The description of preliminary control of data, laid emphasis on careful procedures for verifying the completeness of the identification items. In addition to completeness, it is also essential to check for inconsistencies in identification. In this connection, special procedures such as look-up systems using binary search techniques for possible identifiers and self-checking identification number systems (for example, modulus 10 and modulus 11 techniques) can be used effectively for checking inconsistencies in the identification portion of the information vector. As can be expected, however, error identification by the control checks described above is not exhaustive. Special situations may arise for any of the variables of interest. In the data processing required for detecting errors, these cases may be handled by including in the data editing programme one or more appropriate subroutines to check special relations or conditions pertaining to a specific set of data items or observation vectors.

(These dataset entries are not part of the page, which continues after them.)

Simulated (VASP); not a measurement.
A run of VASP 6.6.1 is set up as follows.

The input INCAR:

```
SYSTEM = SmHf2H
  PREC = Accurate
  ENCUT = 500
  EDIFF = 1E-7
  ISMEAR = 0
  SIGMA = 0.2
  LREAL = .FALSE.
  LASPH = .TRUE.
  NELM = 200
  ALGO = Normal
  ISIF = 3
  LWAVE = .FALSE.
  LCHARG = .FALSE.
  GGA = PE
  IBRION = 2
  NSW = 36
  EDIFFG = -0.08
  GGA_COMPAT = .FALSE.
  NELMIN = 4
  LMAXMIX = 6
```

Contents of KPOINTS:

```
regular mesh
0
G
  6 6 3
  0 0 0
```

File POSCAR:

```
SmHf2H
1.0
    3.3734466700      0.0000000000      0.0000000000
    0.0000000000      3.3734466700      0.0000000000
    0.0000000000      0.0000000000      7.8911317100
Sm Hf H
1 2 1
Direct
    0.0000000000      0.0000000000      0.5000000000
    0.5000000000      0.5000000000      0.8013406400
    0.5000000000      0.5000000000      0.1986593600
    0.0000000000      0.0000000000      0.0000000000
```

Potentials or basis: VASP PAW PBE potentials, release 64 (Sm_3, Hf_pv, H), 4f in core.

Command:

Special cases require individual attention; and in this connection, general techniques such as sorting and searching are useful. The choice of specific techniques for sorting or searching in a particular situation will depend on the way the main set of data items relate to each other in the observation vector, and this in turn will determine the type of controls to be applied to the individual data items in the observation vector. For example, when checking a combination of codes or a coded data item, the binary search may be the procedure of choice for looking up the acceptability of the recorded set or the coded data items, since generally there is no continuous sequence in the structure of such codes. However, when a continuous data structure is used, a direct searching technique may be the method of choice. Another type of checking which may be useful is the "route of answer check." In this instance an answer to a specific question for a subset of the data vector is not applicable. A tree for describing the "route of answers" within the allowed answers to the questions under consideration permits the construction of an ordered path based on the relations among the items contained in the data vector.
Data Bank
The quality control of data will produce clean files for each type of data collected. A properly identified and cross-related set of such files is called a Data Bank.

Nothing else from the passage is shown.